Sunday, March 12, 2017

Rule No. 12: Sometimes names are changed to protect the innocent...or not so innocent.



It was a toss up between Christina and Bonny as my name. I was named Christina, because according to my mother, it sounded like a unique name.  Ha!  I ended up going to school with a few Christinas, one of which lived down the street from me, spelled her name the EXACT same way, and whose birthday was just 3 days before mine.  

No I don't have a black book with names and stars by those names.  There's no spreadsheet listing names and ratings.

Last December, Mr. Wonderful walked back in my life.  Mr. Wonderful because he possesses all the qualities I look for.  As in any new relationship, there are those stages, but the comfortability is there. He does have an actual name, which I like saying, but for now he's Mr. Wonderful.  And I like the way he says my name.  Names such as honey, dear, and babe have been bounced around.  He makes / inspires me to do things I've never thought of doing.  On our most recent date, he mentioned jumping out of an airplane.  Now, while I may not jump out of one, I might do the iFly with him.  I also get excited about camping with him.  We have many things in common.

 After I got my feet wet in the dating pool, I gave guys names.  Until I was sure about them, or it wasn't just casual, one time kind of thing date.  It wasn't that I didn't like their names, but it was easier when I'd talk to my friends.  Plus it became entertaining.  Sometimes the name is what they do, or something about their personality, or what they wore.  

First dip in the Tinder pool was with a guy we'll call Electrician guy. (he had a different name but to further protect the innocent....) I don't know why I agreed to meet him for a drink.  He was not my type at all.  And I should have listened to him when he tried to tell me just what a Tinder date is. Ha! Have a good laugh.  We texted back and forth and he eventually disappeared.  Never to be heard from again.  

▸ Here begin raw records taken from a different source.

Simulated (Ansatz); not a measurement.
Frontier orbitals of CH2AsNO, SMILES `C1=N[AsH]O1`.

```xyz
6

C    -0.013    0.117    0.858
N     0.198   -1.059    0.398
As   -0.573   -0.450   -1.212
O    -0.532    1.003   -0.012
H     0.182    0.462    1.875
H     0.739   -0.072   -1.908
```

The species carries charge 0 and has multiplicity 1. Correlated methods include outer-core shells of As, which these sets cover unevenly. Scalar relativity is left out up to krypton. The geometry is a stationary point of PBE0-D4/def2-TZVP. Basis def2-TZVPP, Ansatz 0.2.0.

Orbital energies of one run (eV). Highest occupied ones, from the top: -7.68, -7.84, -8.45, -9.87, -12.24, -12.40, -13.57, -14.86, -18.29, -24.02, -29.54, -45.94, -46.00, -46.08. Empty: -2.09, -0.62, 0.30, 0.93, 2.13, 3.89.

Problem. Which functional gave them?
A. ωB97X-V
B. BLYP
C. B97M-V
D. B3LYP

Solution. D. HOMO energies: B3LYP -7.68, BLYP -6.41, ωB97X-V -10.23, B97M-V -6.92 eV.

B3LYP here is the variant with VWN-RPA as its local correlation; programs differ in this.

The next few "dates" from Tinder seemed to blend (more like blur) together.  There was Law Guy who worked as a computer forensics at a law firm.  He actually planned a date at a nice restaurant. We had things in common, but in the end, no sparks, no chemistry, and the fastest (well second fastest) good-bye I've ever experienced.  Again, several texts after the "meet and greet," but nothing substantial.  I somehow figured even mentioning I looked forward to seeing him again scared him. He was gone just as fast as his kiss on the cheek good-bye.  

Oh, then there was Sport Coat Boy.  Now outwardly he appeared normal.  We thought along the same lines.  He dressed okay as far as I could tell.  The only things that gave him away and bothered me were he stared at the game instead of me on the only date.  He lived at home (which no, is not a total deal breaker, but a downer) and somewhat looked like he lived in his truck.  He, too, was after one thing and made it somewhat clear.  I thought I'd see him again, only to be fooled.  

What is that saying?  Fool me once, shame on you; fool me twice, shame on me.  

Oh, these must not be forgotten. Two Mr. Fifty Shades. One more harsher than the other. I actually passed one of them today on my walk at lunch.  The more handsome one; the harsher one. The second Mr. Fifty Shades wanted a blended version. What?!  Yes I was intrigued, but not enough to go forward with either of them.  When the conversation sounds like an interview, hmm, that's a little strange.  

Can't forget the pilot.  Arrogant.  Baby mama drama.  He had the fastest good-bye.  He started walking me to my car, but not even halfway, he darted off the other direction.  Disappeared into the night.

Then there was the singles group.  Goodness!  Single Peeps (I'll leave out the name to protect the innocent!)  Although just Single Peeps doesn't say much about it.  I met a couple of good guys in the group. There was the PBF (yes there is such a thing...in Single Peep land)....meaning "Pretend Boyfriend." Explanation for another time.  PBF...that's what I'll call him.  Distance kept us apart, also he worked nights, and I worked days.  But he surprised me at my 5k and felt comfortable to sit and have breakfast with me and my girlfriends afterwards.  Good, grounded guy.  Superman v2 was sprinkled somewhere in there.   According to sources, had the reputation of a player.  

The last one takes the cake.  We'll call him Game Boy, to protect the real name I gave him.  However, he's the one (before Mr. Wonderful) I dated the longest.  It started at the Rodeo cook off last year. Then he latched on to me for the next month.  The one and only night I was at his house, I felt like one of his roommates (oh it gets better) friend (a woman) was going to steal my  jean jacket if I took it off.   That was just the start.  Too many issues to count.  I woke up and realized it wasn't what I wanted.

There were a few more;  Superman v1, the horny neighbor, the confused one, not to mention the one who stood me up.....the coward.  But I think I have found my own "Mr. Big."

I suppose I gave these men names because I knew they were just passing through.  And when I look back, my friends and I can laugh about the Pilot, Superman, the Gerkin (oops revealed the real name), knowing they were just tests (lessons) before I happened upon  the real thing.